EXPLANATORY NOTE
Robert G. Ruhlman, who became the Executive Chairman of the Company and ceased serving as its Chief Executive Officer on January 1, 2024
(the Reporting Person), filed a Schedule 13G relating to the Common Shares, $2 par value per share (Common Shares), of Preformed Line Products Company (the Company), an Ohio corporation, with principal offices at
660 Beta Drive, Mayfield Village, Ohio 44143, in November 2001, which was amended by filing a Schedule 13G/A in February 2003 and February 2004. In March 2004, the Reporting Person further amended his prior Schedule 13G filing by filing a Schedule
13D, which has been further amended by Schedule 13D/A filings in February 2005, September 2006, December 2008, March 2013, October 2016, December 2016 and September 2022. All previous Schedule 13G and Schedule 13D filings by the Reporting Person are
collectively referred to herein as the Schedule 13D.
This Amendment No. 11 to the Schedule 13D (this
Amendment) amends the Items included below in the Schedule 13D. The Amendment is being filed by the Reporting Person to report the distribution of Common Shares by the Third Restatement of the Barbara P. Ruhlman Trust Agreement dated
November 20, 2008 (the 2008 Trust) and the Irrevocable Trust Agreement between Barbara P. Ruhlman and Bernard L. Karr, dated July 29, 2008 (the 2008 IDGT Trust), respectively, to the Reporting Person for no
consideration in accordance with the terms of such trusts. The Reporting Person acted as a co-Business Advisor of the 2008 IDGT Trust and was a beneficiary of each of the 2008 IDGT Trust and the 2008 Trust.
Item 4. |
Purpose of Transaction. |
Item 4 of the Schedule 13D is amended to add the following:
On August 16, 2023, pursuant to an agreement among the Reporting Person, Randall M. Ruhlman and Katherine Wensink, as trustee of the 2008
Trust, the Reporting Person and Randall M. Ruhlman became co-Business Advisors with respect to the investment and voting of the 604,113 Common Shares held by the 2008 Trust.
Pursuant to the terms of the 2008 Trust, the 2008 Trust distributed all 604,113 of the Common Shares held by it to the beneficiaries of the
2008 Trust, including 302,107 Common Shares to the Reporting Person, for no consideration on August 29, 2024. The Reporting Person no longer has any investment or voting power over the other 302,106 Common Shares previously held by the 2008 Trust,
for which he served as co-Business Advisor.
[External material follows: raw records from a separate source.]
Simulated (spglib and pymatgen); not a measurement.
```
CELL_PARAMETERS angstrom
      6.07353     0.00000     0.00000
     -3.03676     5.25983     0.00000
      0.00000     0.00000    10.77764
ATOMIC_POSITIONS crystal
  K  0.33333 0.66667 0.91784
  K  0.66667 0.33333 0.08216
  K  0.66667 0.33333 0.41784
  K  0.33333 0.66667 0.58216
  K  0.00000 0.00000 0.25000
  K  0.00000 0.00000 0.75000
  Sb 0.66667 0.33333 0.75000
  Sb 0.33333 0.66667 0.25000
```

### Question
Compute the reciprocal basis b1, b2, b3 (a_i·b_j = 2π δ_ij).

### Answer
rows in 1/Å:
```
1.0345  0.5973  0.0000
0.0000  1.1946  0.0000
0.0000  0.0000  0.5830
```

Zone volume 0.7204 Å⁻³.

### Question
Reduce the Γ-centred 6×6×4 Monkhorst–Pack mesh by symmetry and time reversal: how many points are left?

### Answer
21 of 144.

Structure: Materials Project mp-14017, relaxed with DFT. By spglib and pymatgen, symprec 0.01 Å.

Pursuant to the terms of the 2008 IDGT Trust, the
2008 IDGT Trust distributed all 810,400 of the Common Shares held by it to the beneficiaries of the 2008 IDGT Trust, including 405,200 Common Shares to a trust for the benefit of the Reporting Person and his descendants and of which the Reporting
Person is trustee, for no consideration on August 29, 2024. The Reporting Person no longer has any investment or voting power over the other 405,200 Common Shares previously held by the 2008 IDGT Trust, for which he served as co-Business Advisor.
Pursuant to the terms of the trust agreement of the Ethel B. Peterson Trust (the
E.P. Trust) of which the Reporting Person was a co-Business Advisor with Randall M. Ruhlman and an independent party served as trustee, the E.P. Trust distributed all 200,226 of the Common Shares
held by it to (a) a trust for the benefit of the Reporting Person and his children, of which the Reporting Person and Randall M. Ruhlman serve as co-trustees, and (b) a trust for the benefit of
Randall M. Ruhlman and his children, of which the Reporting Person and Randall M. Ruhlman serve as co-trustees, for no consideration on December 28, 2022.
Except as otherwise described in this Schedule 13D, the Reporting Person does not have any plans or proposals which relate to or would result
in any of the events or matters described in clauses (a) through (j) of Item 4 to Schedule 13D. The Reporting Person reserves the right to formulate plans and/or make proposals, and take such actions with respect to their investment in the
Company, including any or all of the actions set forth in clauses (a) through (j) of Item 4 of Schedule 13D.